Contrary to the recommendations of experts, the NSW Government last week passed a new law giving police the power to issue a $500 fine for swearing, writes Elyse Methven.
LATE LAST WEEK, the NSW Government passed a package of laws to
‘… combat drug and alcohol-fuelled violence.’
One of these laws may have escaped your attention — a $500 fine for using offensive language.
Fines for swearing in public are not a new thing. Since 1 January 2008, police across NSW have had the power to issue on-the-spot fines (criminal infringement notices) amounting to $150 for the use of offensive language in or near, or within hearing from, a public place or school.
Under Premier Barry O’Farrell’s new laws, that fine has more than tripled in value.
It is an unstated assumption that offensive language laws will, almost always, punish a very small selection of swear words. It is for this reason that these crimes are often referred to as ‘swearing laws’ or ‘anti-swearing laws’.
Police officers are often both the victims of, and witnesses to, such crimes. And in NSW, police tend to target the use of the words fuck (and its derivatives), cunt, or a combination of the two.
Of course, these words are not inherently offensive. The meanings attached to swear words are arbitrary, and change throughout time.
Society gives swear words their power — their ability to shock, offend or embarrass, and also takes it away. For example, the taboo attached to the word cunt has shifted dramatically from the thirteenth century, when a street name in London’s red-light district was called Gropecuntlane (pictured right — the name has since been changed to Magpie Lane).
‘Whether this arresting name was a warning or an encouragement is hard to say, but the term was clearly acceptable publicly.’
Offensive language crimes have existed on our statute books since the 1850s, when words such as bugger, bloody and bastard were considered unutterable, particularly in the presence of women and children. Similar crimes, which forbid the use of indecent, obscene, insulting and offensive language in a public place, exist across Australia, with dramatic differences in the penalties attached to these offences.
Thus, the use of ‘indecent’ language can land someone a $250 fine in South Australia, or six months’ imprisonment in Queensland. And police do not dish out offensive language charges frugally (even if they do so selectively). Last year in NSW alone, police recorded more than 4,000 incidents of offensive language.
The law offers little by way of guidance to clarify the meaning of ‘offensive’ language.
In the leading case, Worcester v Smith  VLR 316, O’Bryan J held that offensive meant:
‘… such as is calculated to wound the feelings, arouse anger or resentment or disgust in the mind of a reasonable person ….’
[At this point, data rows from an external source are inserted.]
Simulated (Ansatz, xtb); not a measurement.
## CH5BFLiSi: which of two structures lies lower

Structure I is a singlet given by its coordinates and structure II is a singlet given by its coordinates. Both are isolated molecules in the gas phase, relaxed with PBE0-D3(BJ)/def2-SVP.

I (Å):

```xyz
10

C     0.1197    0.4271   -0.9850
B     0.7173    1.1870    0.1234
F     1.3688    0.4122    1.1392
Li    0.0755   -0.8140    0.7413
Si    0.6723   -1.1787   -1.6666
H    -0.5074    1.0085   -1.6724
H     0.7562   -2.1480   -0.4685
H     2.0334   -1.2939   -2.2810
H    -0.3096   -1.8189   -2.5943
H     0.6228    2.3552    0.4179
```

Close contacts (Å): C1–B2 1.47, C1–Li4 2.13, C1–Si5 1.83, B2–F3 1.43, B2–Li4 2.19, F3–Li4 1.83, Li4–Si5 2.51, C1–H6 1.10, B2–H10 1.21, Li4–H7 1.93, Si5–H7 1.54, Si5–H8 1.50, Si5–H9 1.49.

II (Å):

Thus, police officers must turn their minds towards whether a hypothetical, ‘reasonable’ Australian would be offended by the language in question. The law does not specify what kind of educational, socio-economic, ethnic, religious or linguistic background this reasonable person has, nor whether they swear liberally, frugally, or recoil at the use of such words. Police officers must also have regard to ‘contemporary community standards’ — a rather elusive legal abstraction in a country that is far from homogenous.
Politicians and shock-jocks tend to place the blame on today’s youth who, according to their rhetoric, liberally swear in public, with little regard for ‘families’ or ‘the community’. But are these politicians and broadcasters not similarly guilty of uttering the occasional (or even the regular) fuck in public?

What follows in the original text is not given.